School board elections are usually sleepy affairs.
But the proposal this year for Madison Prep, a single-gender charter school, has sparked a lively, and sometimes controversial, conversation about one of the most pressing problems facing Madison schools: the achievement gap between students of color and their white peers. The debate has, in turn, sparked interest in the school board.
While there are an unprecedented number of candidate forums and listening sessions under way, we thought we'd pose our own questions to candidates. We focus on evaluation this week, of students, teachers, schools, and the district. What is the importance of student test scores, and how do they reflect upon teachers? What is the impact of No Child Left Behind on Madison schools?
What is the proper way to evaluate teachers? Do you believe they should be evaluated on the basis of student test scores?
We need to have a process that is fair to both teachers and students.
Principals and other administrators should be trained to be thoughtful observers of teachers in their classrooms. This is the best way to understand how students are learning. Principals can take into account how the teacher deals with behavior issues, attendance, and works with other teachers.
While test scores can be another measure that can be considered, it should not be the only, or even the major, factor. Tests reflect only one aspect of student learning -- and then only for some students. There are many students whose learning is not reflected in the scores they earn on tests.
We need to open the lines of communication between teachers and both staff and administration to assess and reassess the work we are doing. Our teachers aim at doing the best for the students. Continuing education is a great way for educators to improve.

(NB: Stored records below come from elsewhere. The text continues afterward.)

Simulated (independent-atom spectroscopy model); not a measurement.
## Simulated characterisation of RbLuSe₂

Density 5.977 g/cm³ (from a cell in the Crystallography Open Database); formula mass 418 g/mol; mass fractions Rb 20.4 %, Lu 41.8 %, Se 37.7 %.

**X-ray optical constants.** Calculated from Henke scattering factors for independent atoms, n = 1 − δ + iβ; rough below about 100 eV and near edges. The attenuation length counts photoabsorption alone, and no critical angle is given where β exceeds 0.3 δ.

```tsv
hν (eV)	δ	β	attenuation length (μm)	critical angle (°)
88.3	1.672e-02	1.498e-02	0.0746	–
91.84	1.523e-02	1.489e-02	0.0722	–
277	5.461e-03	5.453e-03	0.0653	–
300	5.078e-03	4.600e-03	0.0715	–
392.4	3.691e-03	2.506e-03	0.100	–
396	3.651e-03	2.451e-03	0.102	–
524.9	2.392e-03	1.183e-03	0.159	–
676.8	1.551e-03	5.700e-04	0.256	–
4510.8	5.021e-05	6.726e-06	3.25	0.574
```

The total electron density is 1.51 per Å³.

Our teacher evaluations need to focus on supporting effective teaching and improving student learning. I believe our current system can do a better job. In many cases, Madison teachers are evaluated on only one 5-15 minute classroom observation over three years.
If we are to have top notch schools we need to put a high priority on recruiting, retaining, and developing great teachers. No child is going to learn in the classroom without teachers who are fairly compensated, highly trained, supported, and respected.
Student learning suffers from teacher turnover. Nationally, 46% of new teachers leave before their fifth year, and this rate is even higher in high-poverty schools. Our evaluation system must help identify what teachers need to be successful and satisfied in their profession.
The National Education Association, whose members are teachers, has outlined an evaluation framework that includes two components:
- Formative Assessments focus on teacher growth and improved practice. Because these do not include threat of punishment, they can facilitate interaction and flexible forms of feedback among colleagues, students, and parents.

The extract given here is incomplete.